Thursday, July 22, 2010
In explaining the time scales involved in his research, Bernstein sounds like a question on the Scholastic Aptitude Test (SAT).
Bernstein works with lasers that blast pulses of light of durations so short they are measured in femtoseconds, which are one quadrillionth, or one millionth of one billionth of a second.
“It’s kind of hard to get across how short these time scales are,” Bernstein says. “We’ll say that one femtosecond is to a second what three minutes is to the age of the Earth.”
“That sort of boggles their minds,” he says.
Bernstein appreciates how hard such concepts can be to grasp. And he appreciates the ironies involved.
“It’s not much more than a hundred years since strobe or rapid photography had to be used to detect whether or a not a horse’s hooves all left the ground during running,” he said. “It’s only a hundred years since that kind of technology. Now we’ve got basically a strobe light that is so fast that we can resolve what is happening in molecular interactions. So that’s pretty cool.”

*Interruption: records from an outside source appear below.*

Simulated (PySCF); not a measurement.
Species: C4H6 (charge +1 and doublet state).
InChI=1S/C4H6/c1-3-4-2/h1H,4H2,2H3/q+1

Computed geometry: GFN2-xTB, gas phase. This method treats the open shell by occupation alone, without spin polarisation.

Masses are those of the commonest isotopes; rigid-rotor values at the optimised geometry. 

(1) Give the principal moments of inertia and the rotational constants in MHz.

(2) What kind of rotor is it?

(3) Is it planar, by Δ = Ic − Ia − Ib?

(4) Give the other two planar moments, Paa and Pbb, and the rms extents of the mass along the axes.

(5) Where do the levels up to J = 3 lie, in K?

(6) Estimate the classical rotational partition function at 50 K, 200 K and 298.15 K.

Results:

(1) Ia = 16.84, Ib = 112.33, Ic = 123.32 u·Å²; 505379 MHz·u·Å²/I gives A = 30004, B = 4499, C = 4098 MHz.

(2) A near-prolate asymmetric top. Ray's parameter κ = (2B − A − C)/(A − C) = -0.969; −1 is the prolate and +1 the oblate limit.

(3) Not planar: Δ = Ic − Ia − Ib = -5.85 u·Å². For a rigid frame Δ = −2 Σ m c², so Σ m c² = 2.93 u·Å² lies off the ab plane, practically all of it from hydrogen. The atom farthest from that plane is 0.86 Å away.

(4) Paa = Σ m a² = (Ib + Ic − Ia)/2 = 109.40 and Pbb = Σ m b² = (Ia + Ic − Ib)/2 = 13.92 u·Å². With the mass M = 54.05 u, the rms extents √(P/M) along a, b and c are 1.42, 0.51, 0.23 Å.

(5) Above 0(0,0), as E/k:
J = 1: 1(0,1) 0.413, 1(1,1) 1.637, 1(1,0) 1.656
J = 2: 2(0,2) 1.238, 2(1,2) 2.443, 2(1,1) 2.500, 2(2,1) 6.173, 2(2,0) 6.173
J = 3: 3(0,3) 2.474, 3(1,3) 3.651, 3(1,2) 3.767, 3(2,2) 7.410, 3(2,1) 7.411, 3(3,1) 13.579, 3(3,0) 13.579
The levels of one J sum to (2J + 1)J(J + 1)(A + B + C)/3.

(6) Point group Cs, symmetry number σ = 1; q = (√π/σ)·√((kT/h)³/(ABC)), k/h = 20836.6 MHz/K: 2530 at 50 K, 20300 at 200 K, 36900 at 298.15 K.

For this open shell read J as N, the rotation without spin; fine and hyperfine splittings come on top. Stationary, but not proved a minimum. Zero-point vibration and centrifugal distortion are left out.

When the laser strikes a material, it creates extreme states of matter that occur in the centers of stars and planets. On Earth, that can be done only microscopically and for a short period.
“But we’re able to extrapolate from such experiments what happens within stars,” he says. “The short pulses allow us to reproduce those kinds of events in short amount of times. But I think it’s ironic that we can study things that occur on a cosmic time scale, locally, with these tools.”